How Much House Is Affordable?

Apr 18, 2014 by

homeA special treat today: a guest post by Tali Wee of residential real estate titan Zillow. Enjoy!

Home shoppers beginning their searches often struggle with where to start the process. Before addressing the important home qualifiers such as location, number of bedrooms and a master list of must-have features, shoppers should carefully evaluate how much home they can afford. Once buyers settle on their maximum spends, they can really begin qualifying neighborhoods and property specifics.

As buyers shop for homes they can calculate housing expenses to get an idea of how much each mortgage might cost monthly. The general rule for affordability is a buyer’s mortgage, taxes and insurance combined should not exceed 25 to 28 percent of his or her monthly income. However, buyers should assess a handful of other factors to determine how much they truly can afford. Here are five additional components for buyers to calculate.

1. Disposable Income

First-time buyers who currently rent are accustomed to their monthly rents and lifestyles. Typically, rents are less than mortgages, and almost always less than the total costs of homeownership. In homes, utility bills increase due to the size of the property and all maintenance becomes the homeowner’s responsibility. Therefore, first-time buyers have to alter their spending habits to meet their new bills. Evaluate budgets to identify the best places to cut corners. If buyers aren’t willing to give up nights out or other expenses, they should only search for homes costing close to or less than their current rents.

2. Debt-to-Income Ratio

Another guideline to help identify how much buyers can afford is their debt-to-income ratio (DTI). To calculate DTI, add up the cost of housing expenses (monthly mortgages, taxes, insurance) plus all other monthly obligations such as minimum credit card payments, student loan payments, car payments, etc. Buyers should then divide that sum by their gross monthly incomes. The resulting percentage is the buyers DTI and should not exceed 43 percent of his or her monthly income. As a general rule, conventional loan buyers need a DTI of 36 percent and FHA loan buyers, 41 percent. Buyers with higher DTIs should work to reduce debt before buying a home.

3. Credit Score

A buyer’s credit score is a major factor that dictates the mortgage interest rate offered by the lender. Higher interest rates make borrowing money from the lender more expensive, and therefore create higher monthly mortgage payments. Buyers with interest rates of 740 or above are offered the lowest interest rates available. If buyers have low credit scores, they should work on raising them before buying a home. Otherwise their loans will cost more and they’ll be able to afford less.
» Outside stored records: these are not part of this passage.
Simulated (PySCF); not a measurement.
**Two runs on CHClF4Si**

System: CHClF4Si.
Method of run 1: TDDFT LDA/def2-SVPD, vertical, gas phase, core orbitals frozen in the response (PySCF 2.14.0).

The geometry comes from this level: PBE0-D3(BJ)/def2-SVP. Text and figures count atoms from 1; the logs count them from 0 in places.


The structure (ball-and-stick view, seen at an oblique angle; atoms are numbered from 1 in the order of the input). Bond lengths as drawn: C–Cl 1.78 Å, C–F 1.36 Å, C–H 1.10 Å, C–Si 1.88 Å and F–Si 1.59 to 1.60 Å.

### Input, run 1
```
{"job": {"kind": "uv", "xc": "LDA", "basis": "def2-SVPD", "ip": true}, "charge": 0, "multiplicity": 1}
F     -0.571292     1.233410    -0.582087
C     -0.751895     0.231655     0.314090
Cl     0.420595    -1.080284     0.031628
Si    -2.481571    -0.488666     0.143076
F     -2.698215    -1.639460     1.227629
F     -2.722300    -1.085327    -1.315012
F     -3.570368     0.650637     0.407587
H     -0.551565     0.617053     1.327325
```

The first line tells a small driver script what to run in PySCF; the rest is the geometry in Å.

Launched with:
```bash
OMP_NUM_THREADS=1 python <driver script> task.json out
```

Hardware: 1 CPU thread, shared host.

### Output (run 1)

4. Down Payment & Closing Costs

Down payments range between 5 and 20 percent of the total value of the home. Homebuyers who want to avoid paying private mortgage insurance (PMI) should be prepared to pay the full 20 percent of the price of the home as their down payments. PMI is insurance paid to the lender to protect the lender’s investment; it’s paid by the borrower until he or she has 20 percent equity in the home. In addition to the down payment, buyers pay closing costs of 2 to 5 percent of the home’s purchase price. It is negotiable for the seller to cover a portion of the closing costs, but first-time buyers calculating affordability should factor in potential closing costs.

5. Maintenance Costs

Buyers can assume annual maintenance costs of 1 to 4 percent of the total price of their homes. Each year homeowners have to pay for upkeep on their properties from big ticket items such as replacing the roof, windows, water damage or HVAC system to smaller repairs including adding attic insulation, painting, replacing a screen, light bulbs or filter. All of these basic maintenance costs add up quickly and they’re entirely new costs for first-time buyers who are accustomed to their landlords paying for maintenance.

Though affordability is entirely circumstantial, prospective buyers can use these guidelines to evaluate their budgets, calculate their DTI and potential interest rates while accounting for closing costs and future home repairs. When all of these steps are balanced and compared to the expert recommended percentages, buyers have a great baseline to begin home shopping.